Ghosh said he does not see an end to the rate hike cycle of the Fed in the short-term, which makes a case for the RBI to contemplate about decoupling.
“My point is can we match the Fed stroke by stroke? At some point of time we need to pause and think whether the impact of the earlier rate hikes (by the RBI) has percolated down into the system … I don’t see any end to the Fed’s cycle soon, it could be three or more rate hikes going ahead,” Ghosh said.
He was speaking at a session organised by the Bharat Chamber of Commerce here.
In January 2023, the country’s inflation jumped up to 6.52 per cent, above the RBI’s tolerance level of 6 percent. This came after inflation remaining above 6 per cent for 10 out of twelve months in 2022. Most economists believe that the RBI will hike rates to soften inflation, which in recent times has been spurred by food prices.
The US Federal Reserve has also been raising rates and has actually been more aggressive than the RBI, raising policy rates by 4.5 per cent since March 1, last year.
“If you look into the 2008 cycle, you will see that central banks raised rates in unison but when they cut rates, they did so based on country-specific factors… The RBI needs to think if we can decouple from the Fed or see if we are keeping pace with them,” Ghosh told PTI on the sidelines of the event.
He said the RBI has raised interest rates by 250 basis points since May 2020, and this cycle is still underway. The repo rate at present stands at 6.50 per cent.
“We need to ensure there is an end to this rate hike cycle and that should be data-dependent, otherwise at some point of time, this could hurt India’s economic recovery,” the senior SBI official said.

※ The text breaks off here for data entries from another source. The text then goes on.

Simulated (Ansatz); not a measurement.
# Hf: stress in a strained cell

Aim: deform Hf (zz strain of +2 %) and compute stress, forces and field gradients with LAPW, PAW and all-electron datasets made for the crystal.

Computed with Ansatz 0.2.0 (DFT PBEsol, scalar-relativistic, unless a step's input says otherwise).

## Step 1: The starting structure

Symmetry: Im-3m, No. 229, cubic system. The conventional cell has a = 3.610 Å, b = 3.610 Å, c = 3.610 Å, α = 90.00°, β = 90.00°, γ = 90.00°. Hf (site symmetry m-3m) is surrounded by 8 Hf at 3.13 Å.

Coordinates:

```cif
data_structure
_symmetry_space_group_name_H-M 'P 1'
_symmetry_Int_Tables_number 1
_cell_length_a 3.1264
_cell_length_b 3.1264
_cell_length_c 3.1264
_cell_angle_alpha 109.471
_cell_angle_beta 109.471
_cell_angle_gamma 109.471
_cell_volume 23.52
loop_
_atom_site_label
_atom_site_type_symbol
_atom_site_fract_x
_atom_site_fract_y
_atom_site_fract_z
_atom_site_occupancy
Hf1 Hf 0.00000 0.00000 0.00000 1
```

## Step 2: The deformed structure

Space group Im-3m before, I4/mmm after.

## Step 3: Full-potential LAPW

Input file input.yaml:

On speculations of a possible global recession and its impact on India, Ghosh said there have been talks of a slowdown of exports in such a situation, but a recent SBI report suggests otherwise.
He said the study took into account 19 export commodities, and of these, 14 were found to be “macro-agnostic” (agnostic to the global business cycle).
“This indicates that even if global growth declines, exports will not significantly decline… one of the reasons for that is agriculture exports have picked up, which is usually not sensitive to global factors,” Ghosh said.